Mauritius looks up to India
By T P Sreenivasan
03rd November 2012 12:00 AM
There could not have been a better venue for a regional conclave of the Indian diaspora than Mauritius. It is indeed the Indian diaspora capital of the world, not in terms of numbers, but in terms of the most concentrated presence of people of Indian origin per square kilometre. Mauritius also has the distinction of having elected a Person of Indian Origin (PIO) for the first time in history as a head of the government. “We planned a ‘mini’ Pravasi Bharatiya Divas (PBD), but there is nothing ‘mini’ about this PBD…. Next time, we should organise one, not in the Swami Vivekananda Hall (the largest facility on the island), but on the beaches where every Mauritian can join in”, said Indian high commissioner T P Seetharam. According to him, the registration had to be closed several days before the event as it had exceeded the target of 800 participants.

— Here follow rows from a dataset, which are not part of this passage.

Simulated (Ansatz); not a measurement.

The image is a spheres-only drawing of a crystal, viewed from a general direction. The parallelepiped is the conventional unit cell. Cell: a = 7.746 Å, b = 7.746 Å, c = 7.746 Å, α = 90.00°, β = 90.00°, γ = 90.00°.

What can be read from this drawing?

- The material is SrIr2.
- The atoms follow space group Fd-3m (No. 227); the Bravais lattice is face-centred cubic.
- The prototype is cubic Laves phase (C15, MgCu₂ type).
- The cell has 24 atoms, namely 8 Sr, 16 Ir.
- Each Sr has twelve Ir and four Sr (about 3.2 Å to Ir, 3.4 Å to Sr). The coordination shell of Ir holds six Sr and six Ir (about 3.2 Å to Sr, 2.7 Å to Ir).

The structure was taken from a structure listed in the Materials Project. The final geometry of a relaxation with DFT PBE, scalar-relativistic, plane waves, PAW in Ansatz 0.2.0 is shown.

An African PBD had already been held in Durban earlier and so the Mauritius PBD was basically for the Indian Ocean islands, including Reunion, Madagascar and Comoros and quite naturally, Mauritius embraced it with warmth and enthusiasm. The Government of Mauritius worked with the Ministry of Overseas Indian Affairs and the High Commission of India to create a PBD to remember and one of the best-organised ones. It was an occasion for uninhibited celebration of the links with India and for demonstrating that India’s umbilical chord with the majority of Mauritius citizens is strong and durable.
In the early days of the Jaswant Singh-Strobe Talbott talks in Washington following the 1998 nuclear tests, Talbott asked Jaswant Singh whether the latter could think of any country in the world, which would support India unconditionally if India faced a threat. While Jaswant Singh was still thinking of an answer, Talbott said, “I mean, excluding Mauritius and Bhutan”. Jaswant Singh said nothing. This may not be a true story, but it tells a lot of the truth. There is at least one resolution, Pakistan’s proposal for a ‘Nuclear Weapon Free Zone (NWFZ) in South Asia’ which is tabled every year in the UN General Assembly against which only India, Mauritius and Bhutan vote. All others either support the resolution or, as a gesture to India, abstain at best. Our point that a NWFZ in South Asia is untenable when nuclear weapons are present in the near neighbourhood has few takers as they consider NWFZs as holy cows.
Mauritius supports the Indian positions in the UN more as a gesture of solidarity than on merit. It has not signed the CTBT till today, because of India’s difficulties with it. Some other countries, which are close to India, constantly plead with us to understand that they may have to vote differently from India on issues of no direct interest to India to establish their credibility in the international community, but Mauritius supports our positions unconditionally. We have come to expect it as a matter of course so much so that when Mauritius omitted to mention support for India’s permanent membership in the UN Security Council in the General Assembly debate this year, there was some commotion in South Block. Mauritius repeatedly explained that it was an omission on the part of the delegation in New York, which thought that it was not a live issue this year.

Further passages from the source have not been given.